2018 budget: Succour for FG as OPEC extends oil cut quota


Funding for Nigeria’s 2018 budget may soon receive a fresh boost as the Organisation of Petroleum Exporting Countries (OPEC) and non-OPEC producers led by Russia agreed on Thursday to extend oil output cuts until the end of 2018.

The decision is to assist the cartel to finish clearing a global glut of crude while signalling a possible early exit from the deal if the market overheats.

OPEC also decided to cap the output of Nigeria and Libya at 2017 levels without deciding on figures. Both countries have been previously exempt from cuts due to unrest and lower-than-normal production.

The decision of OPEC to allow Nigeria continue to enjoy production cut exemption is expected to provide a soft landing for its N8.6 trillion 2018 budget, which represents an increase of 16 percent from the 2017 budget.

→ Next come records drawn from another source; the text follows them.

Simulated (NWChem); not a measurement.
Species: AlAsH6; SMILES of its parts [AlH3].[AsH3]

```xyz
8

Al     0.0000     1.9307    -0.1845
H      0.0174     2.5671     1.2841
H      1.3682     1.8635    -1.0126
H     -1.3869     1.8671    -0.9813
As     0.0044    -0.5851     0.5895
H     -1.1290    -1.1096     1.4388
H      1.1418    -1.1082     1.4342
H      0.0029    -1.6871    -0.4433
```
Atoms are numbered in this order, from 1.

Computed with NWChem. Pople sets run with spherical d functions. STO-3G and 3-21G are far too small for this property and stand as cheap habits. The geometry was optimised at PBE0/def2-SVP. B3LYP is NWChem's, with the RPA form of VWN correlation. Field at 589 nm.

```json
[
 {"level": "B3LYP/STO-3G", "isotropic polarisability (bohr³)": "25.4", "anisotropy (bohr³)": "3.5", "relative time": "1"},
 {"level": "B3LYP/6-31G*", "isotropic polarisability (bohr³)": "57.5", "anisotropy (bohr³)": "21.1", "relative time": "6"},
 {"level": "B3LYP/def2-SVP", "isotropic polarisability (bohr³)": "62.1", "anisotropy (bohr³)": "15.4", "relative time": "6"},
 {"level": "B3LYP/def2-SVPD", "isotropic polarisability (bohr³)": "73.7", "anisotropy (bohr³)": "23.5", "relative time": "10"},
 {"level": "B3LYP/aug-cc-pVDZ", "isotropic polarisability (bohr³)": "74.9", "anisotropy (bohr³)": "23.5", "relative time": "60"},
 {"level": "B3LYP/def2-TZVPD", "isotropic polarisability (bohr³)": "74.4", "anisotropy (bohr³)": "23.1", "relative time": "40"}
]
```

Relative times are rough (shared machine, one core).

Prior to yesterday’s meeting in Vienna, stakeholders have expressed concern that should OPEC decide to suspend the exemption by March 2018, funding of the 2018 budget may run into murky waters as more OPEC members will ramp production by pumping more oil into the market, thereby crashing oil prices, currently hovers around $60 per barrel.

The Federal Government in its 2018 budget proposal had put oil production at 2.3 million barrels per day (bpd) with a price benchmark of $45.

Commenting on the extension granted to Nigeria till end of 2018, Chairman of Petroleum Technology Association (PETAN), Mr. Bank Anthony Okoroafor, said the decision remained a welcome development as low oil prices led to several contract cancellation and deferment for the better part of 2017.

He said the extension granted to Nigeria by OPEC may not be unconnected with the series of setback the country suffered in 2017, due to attacks on oil facilities, which left production to an all-time low of 800,000 barrels per day(bpd).

The PETAN chairman lamented that the disruptions in oil production led to a loss of about $66 million per day, advising that the Federal Government should endeavour to implement the Memorandum of understanding (MoU) signed with the Niger Delta region in order to have uninterrupted oil production in the years ahead.

Iranian Oil Minister Bijan Zanganeh told reporters the OPEC agreed to extend the cuts by nine months until the end of 2018, as largely anticipated by the market.

Russia, which this year reduced production significantly with OPEC for the first time, has been pushing for a clear message on how to exit the cuts so the market does not flip into a deficit too soon, prices don’t rally too fast and rival U.S. shale firms don’t boost output further.

Russia needs much lower oil prices to balance its budget than OPEC’s leader Saudi Arabia, which is preparing a stock market listing for national energy champion Aramco next year and would hence benefit from pricier crude.

The producers’ current deal, under which they are cutting supply by about 1.8 million barrels per day in an effort to boost oil prices, expires in March.

The OPEC meeting was followed by talks with the non-OPEC producers.

A delegate told Reuters non-OPEC had agreed to extend the cuts in tandem with OPEC until the end of 2018.

Before the meetings, Saudi Energy Minister Khalid al-Falih, said it was premature to talk about exiting the cuts at least for a couple of quarters and added that OPEC would examine progress at its next regular meeting in June.

“When we get to an exit, we are going to do it very gradually … to make sure we don’t shock the market,” he said.

The Iraqi, Iranian and Angolan oil ministers also said before Thursday’s meetings that a review of the deal was possible in June in case the market became too tight.

Zanganeh said later no such debate had taken place at the OPEC meeting. However, a draft OPEC communique said the duration would be reviewed in June based on fundamentals.

“We will review the market situation and needs, and whether to keep the same level of cut or gradually decrease or increase it,” one delegate said.

International benchmark Brent crude rose around 0.5 percent on Thursday to trade above $63 per barrel.

With oil prices rising above $60, Russia has expressed concerns that an extension for the whole of 2018 could prompt a spike in crude production in the United States, which is not participating in the deal.

“If producers in the U.S. increase their rig count over the next few months due to higher prices then I expect another price collapse by the end of 2018,” said Scott Sheffield, executive chairman of Pioneer Natural Resources Co, one of the largest producers in the Permian Basin of Texas and New Mexico, the largest U.S. oilfield.